The impact of water content in synthetic gearbox oil depends on whether the water content is near its saturation limit and if it fully dissolves in the lube. For O&M crews, it is important to consider the two types of commonly-used gearbox oils and how they differ.

Types of fluids
A few conventional synthetic hydrocarbon-based gear oils include those referred to as ashless, and sulfur or phosphorous additive package. In contrast, non-ashless or organo-metallic oil is also based on synthetic hydrocarbons, a special plastic deformation (PD), and a surface improvement additive package. When activated by high specific loads and corresponding temperatures, synthetic oil helps equalize roughness without creating abrasion leading to the surface improvement.

Organo-metallic gear oils are designed to protect and maximize the performance of wind-turbine gearboxes. This formulation offers high-load carrying capability and a low coefficient of friction with superior protection against micropitting. The oil can even reverse some gearbox damage. Extensive tests by a lubrication specialist explored the effects of water content in gear oil.

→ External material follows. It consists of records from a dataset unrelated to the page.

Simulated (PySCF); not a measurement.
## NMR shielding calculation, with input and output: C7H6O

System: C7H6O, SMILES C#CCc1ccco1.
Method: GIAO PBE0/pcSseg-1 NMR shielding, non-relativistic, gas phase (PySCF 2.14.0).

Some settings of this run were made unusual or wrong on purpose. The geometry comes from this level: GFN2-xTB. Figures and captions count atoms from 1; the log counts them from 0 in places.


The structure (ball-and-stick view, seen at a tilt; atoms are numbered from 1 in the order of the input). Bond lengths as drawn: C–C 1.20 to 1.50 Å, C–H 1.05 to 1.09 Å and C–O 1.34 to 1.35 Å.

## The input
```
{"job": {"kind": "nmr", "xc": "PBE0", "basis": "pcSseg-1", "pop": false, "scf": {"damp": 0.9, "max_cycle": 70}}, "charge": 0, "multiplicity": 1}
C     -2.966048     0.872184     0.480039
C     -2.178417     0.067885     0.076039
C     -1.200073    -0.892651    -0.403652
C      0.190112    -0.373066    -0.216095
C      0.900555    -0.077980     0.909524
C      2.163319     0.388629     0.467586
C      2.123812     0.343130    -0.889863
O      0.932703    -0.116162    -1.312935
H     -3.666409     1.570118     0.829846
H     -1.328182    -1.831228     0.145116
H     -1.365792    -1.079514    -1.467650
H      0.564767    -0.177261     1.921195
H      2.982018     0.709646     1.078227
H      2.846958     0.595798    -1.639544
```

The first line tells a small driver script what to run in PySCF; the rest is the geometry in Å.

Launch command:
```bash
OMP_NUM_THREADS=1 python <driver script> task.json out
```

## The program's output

Powertrib (www.powertrib.com), an independent testing tribological research organization, conducted a series of tests to measure the effect of water in different lubricants and lubrication regimes, and report on the findings.

The poly-alpha-olefin-based, ISO 320-grade gear oils tested include:

• Conventional ashless lubricant with an additive – its typical saturation limit of water is at 60° C and around 250 ppm
• PD additive (organo-metallic) with a saturation limit of water typically at 60° C and around 1,000 ppm

Test results
FAG (Schaeffler) FE8 test simulations for wind-turbine gear oils were run using Powertrib’s triple-disc test rig. Water content for Powertrib’s testing consisted of dry, less than 50 ppm water, and wet, about 200 ppm water for the conventional lubricant and about 800 ppm water for PD oil. Tests were run at higher than normal water levels (saturated). This is considered a worst-case scenario.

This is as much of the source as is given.